- 27.9% of homes across the U.S. lost value over the past year, according to Zillow’s August Real Estate Market Report.
- The Eastern U.S. saw the biggest drops in home values, while values in the West held fairly steady. "Slow" markets like Baltimore (48.1%), Philadelphia (43.4%) and Washington, DC (41.2%) had the largest percentage of homes lose value, while "hot" markets like Denver (1.5%), Dallas (4%), San Francisco (5.2%) and San Jose (6.5%) had the smallest.
- Home values rose nationally 3.3% from a year ago, reaching a Zillow Home Value Index of $180,800, which suggests that the U.S. housing growth rate has leveled off, according to Zillow.
Zillow Chief Economist Svenja Gudell said of the home value decreases, "We're not going in reverse, but we are hitting the brakes a bit in some markets... The reality is there are still areas lagging behind in the recovery."

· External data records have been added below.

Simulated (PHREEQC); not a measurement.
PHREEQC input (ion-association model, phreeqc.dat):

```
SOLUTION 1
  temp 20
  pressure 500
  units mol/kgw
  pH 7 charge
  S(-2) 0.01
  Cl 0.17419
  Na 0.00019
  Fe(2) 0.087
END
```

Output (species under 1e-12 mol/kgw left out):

However, on the upside, renters, according to Zillow, may be finding more homebuying opportunities in the slower markets. Between January and August, the percentage of Philadelphia renters planning to buy a home within a year jumped 10%.
Coupled with the fact that rents, according to the Zillow Rent Index, are growing faster than home values, the slowing of home prices could encourage renters in the slower markets to enter the housing market. Builders in those slower markets could soon see an influx of potential new buyers.